Bruce Stokes, director of global economic attitudes at Pew Research Center, in an interview with The Sunday Guardian talked about populism in the US and UK, its effects on the world and the position of India on the populism map, among other things. Excerpts:
Q: How would you explain the rise of populism in the United States and the United Kingdom? How different are they?
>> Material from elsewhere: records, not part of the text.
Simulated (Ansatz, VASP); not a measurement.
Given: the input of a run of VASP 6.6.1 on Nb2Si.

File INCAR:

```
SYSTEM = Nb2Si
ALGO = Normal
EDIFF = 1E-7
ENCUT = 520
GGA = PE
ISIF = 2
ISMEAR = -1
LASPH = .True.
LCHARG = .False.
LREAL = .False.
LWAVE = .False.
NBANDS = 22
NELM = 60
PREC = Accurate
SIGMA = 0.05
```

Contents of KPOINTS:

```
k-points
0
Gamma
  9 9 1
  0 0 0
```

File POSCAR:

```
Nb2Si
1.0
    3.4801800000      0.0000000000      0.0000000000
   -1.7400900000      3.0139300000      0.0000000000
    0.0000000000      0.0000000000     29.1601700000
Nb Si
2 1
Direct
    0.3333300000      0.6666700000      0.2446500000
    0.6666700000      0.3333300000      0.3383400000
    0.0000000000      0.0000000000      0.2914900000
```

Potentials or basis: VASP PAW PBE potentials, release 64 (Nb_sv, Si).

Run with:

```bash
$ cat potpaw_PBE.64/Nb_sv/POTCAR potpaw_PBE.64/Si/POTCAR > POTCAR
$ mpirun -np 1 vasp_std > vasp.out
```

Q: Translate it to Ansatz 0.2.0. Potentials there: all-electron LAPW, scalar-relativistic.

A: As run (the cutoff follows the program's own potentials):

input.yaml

A: Our polling data, and that of others, suggests multiple roots for the recent rise in populism. There has been a decline in public faith in institutions such as the European Union, the US government, the US Congress, corporations, unions and so forth and a related decline in faith in elites. This may, in part, be a consequence of unhappiness in the state of the economy, the belief that the gap between the rich and the poor is rising and a decline in the belief that the future will be better than the past. Coupled with these economic sentiments is a rise of nativism, concern about the other, antipathy toward refugees, Muslims, and some questioning of the value of diversity.
Q: Between Trump and Clinton, from whose victory would the economies of developing countries such as India benefit the most?
A: It is really impossible to say. Our surveys show that about half of the American public says trade deals are good for the economy and are willing to import more from the developing world. At the same time, both candidates have spoken out against the Trans-Pacific Partnership, the main trade deal now being considered by the US and the only one involving some developing economies. Neither candidate has focused much on trade with India, so the future of US-India trade is hard to forecast.
Q: What are the side-effects of populism that the world at large faces due to the emergence of populism in the US and the UK? Are there benefits too?
A: Globalisation involves the movement of goods, services and people in unprecedented numbers. Populism—be it anti-trade sentiment among some in America, anti-refugee sentiment in parts of Europe—seems to be telling us in our surveys that they want those trade and people flows to slow down or stop. Our surveys show that Americans and many Europeans believe that trade is more likely to lower wages and destroy jobs than it is to raise wages and create jobs. As long as some people believe that, and given the history of wage stagnation and manufacturing job losses in the US over the last generation they have some reason to be upset, it may prove difficult for politicians to advocate deeper international economic integration. Witness the fact that both Donald Trump and Hillary Clinton oppose the TPP. Are there benefits from populism? It could prove a wakeup call for elites, that issues of income inequality, lack of job creation are the issues our surveys show are foremost in people’s minds and need to finally be addressed.
Q: How is populism in India different from others?
A: We know from our surveys that Indians are concerned about inequality and lack of job creation, which parallels concerns in Europe and the United States. Populism in India, with the election of the Modi government, may well have prefigured that in the West.
Q: What are your views about Prime Minister Narendra Modi’s economic policy and handling of subsidies? How do you see the “Give it up” on fuel subsidy?
A: The Pew Research Center does not make judgements about individual governments’ policies. Our survey shows that 62% of Indians approve of his handling of unemployment and a similar share approve of his efforts in helping the poor.
Q: Pew Research revealed that Narendra Modi’s party BJP did not fare as well as the leader did and the popularity of Modi has fallen in rural areas as compared to last year. How do you interpret these facts?
A: Be careful with such an assessment. In our 2016 survey, 81% of Indians have a favourable view of Modi and 80% have a favourable view of the BJP. That is not a statistically significant difference by any stretch of the imagination. It is true that Modi’s favourability is down 6 percentage points from 2015 and the BJP’s is down 7 points. But these are not major declines, when eight-in-ten Indians still see both favourably.